Ride Of The Week 07/4/2022: Bob Bachman's 1969 GTO Restomod


YOU CAN GO HOME AGAIN

I’m jealous of those people who have managed to hold on to their first car. I’m just as envious of those folks who’ve let a car go and found their way back to it. That is the story of Bob Bachman and his 1969 GTO.


Bob is both the 2nd and 5th owner of this car. He purchased it in 1973 as a high school student and drove it daily as an upperclassman. But the new 1974 models were calling to him, so he proudly traded the car on a brand-new GTO, on the x body platform.


When he showed up with the new car to pick up his then-girlfriend, she was not pleased. “This car’s ugly, she said, where’s the green GTO,” Bob described his now-wife’s first reaction to his first new car purchase. She really loved that ’69 and spent the first couple of decades of their marriage searching for the car. And as the story goes, she found it, sitting in a field, which is what probably saved it.
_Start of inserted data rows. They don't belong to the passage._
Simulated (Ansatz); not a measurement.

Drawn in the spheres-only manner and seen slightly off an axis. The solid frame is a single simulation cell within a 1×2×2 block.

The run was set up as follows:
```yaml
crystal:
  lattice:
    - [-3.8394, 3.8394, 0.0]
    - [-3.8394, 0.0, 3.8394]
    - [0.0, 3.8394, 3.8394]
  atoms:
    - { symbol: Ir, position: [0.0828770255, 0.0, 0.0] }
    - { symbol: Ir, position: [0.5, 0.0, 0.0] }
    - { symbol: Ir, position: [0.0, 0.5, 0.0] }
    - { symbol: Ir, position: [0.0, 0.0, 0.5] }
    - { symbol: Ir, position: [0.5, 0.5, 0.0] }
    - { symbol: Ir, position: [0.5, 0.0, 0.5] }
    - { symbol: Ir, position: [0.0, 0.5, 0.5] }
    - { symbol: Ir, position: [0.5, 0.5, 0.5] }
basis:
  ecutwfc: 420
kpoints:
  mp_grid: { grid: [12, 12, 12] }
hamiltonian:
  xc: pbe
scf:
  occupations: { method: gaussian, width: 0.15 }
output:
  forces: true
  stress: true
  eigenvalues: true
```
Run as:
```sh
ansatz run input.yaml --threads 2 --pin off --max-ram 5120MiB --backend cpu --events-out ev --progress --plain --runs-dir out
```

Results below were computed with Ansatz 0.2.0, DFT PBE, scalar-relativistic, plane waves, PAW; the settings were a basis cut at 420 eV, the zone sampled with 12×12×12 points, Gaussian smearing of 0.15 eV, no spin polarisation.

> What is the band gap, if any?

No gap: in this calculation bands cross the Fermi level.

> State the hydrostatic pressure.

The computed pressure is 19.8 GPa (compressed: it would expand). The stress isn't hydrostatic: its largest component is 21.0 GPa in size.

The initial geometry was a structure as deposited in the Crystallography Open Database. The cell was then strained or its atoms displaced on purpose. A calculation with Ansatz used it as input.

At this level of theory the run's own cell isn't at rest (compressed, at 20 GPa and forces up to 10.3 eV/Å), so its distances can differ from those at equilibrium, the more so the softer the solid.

Turns out, the next owner of the car was a Penn State college student. During his tenure as owner, it spun a bearing and was left sitting in a service station parking lot in the mid-80s where the next owner happened upon it. Noticing that it was a true ‘242’ car, meaning that the VIN tag indicated factory GTO status, he bought it with the intent of restoring it. However, it languished in a field until the Bachmans found it.


From there it was a 13-year process to remake the GTO into Bob’s dream car. “Why restore a car with yesterday’s parts,” Bob remarked. He set out to make the car a modern driver, with UMI suspension components, a Legend 5-speed backing up the 406 ci V8 with FiTech EFI. It’s finished in the original Pontiac Limelight Green and a NOS vinyl top.


There are only two things that Bob didn’t update on the GTO. One was the T-handle he installed on the shifter back in 1973 when he first got the car. The other, were the scratches on the rear glass. “I thought about replacing the window, but I made those scratches.” Bob was late for school one cold morning in 1974 and didn’t have an ice scrapper. So, he used a puddy knife to get the frost off the rear window. Thus, the scratched remain as a reminder.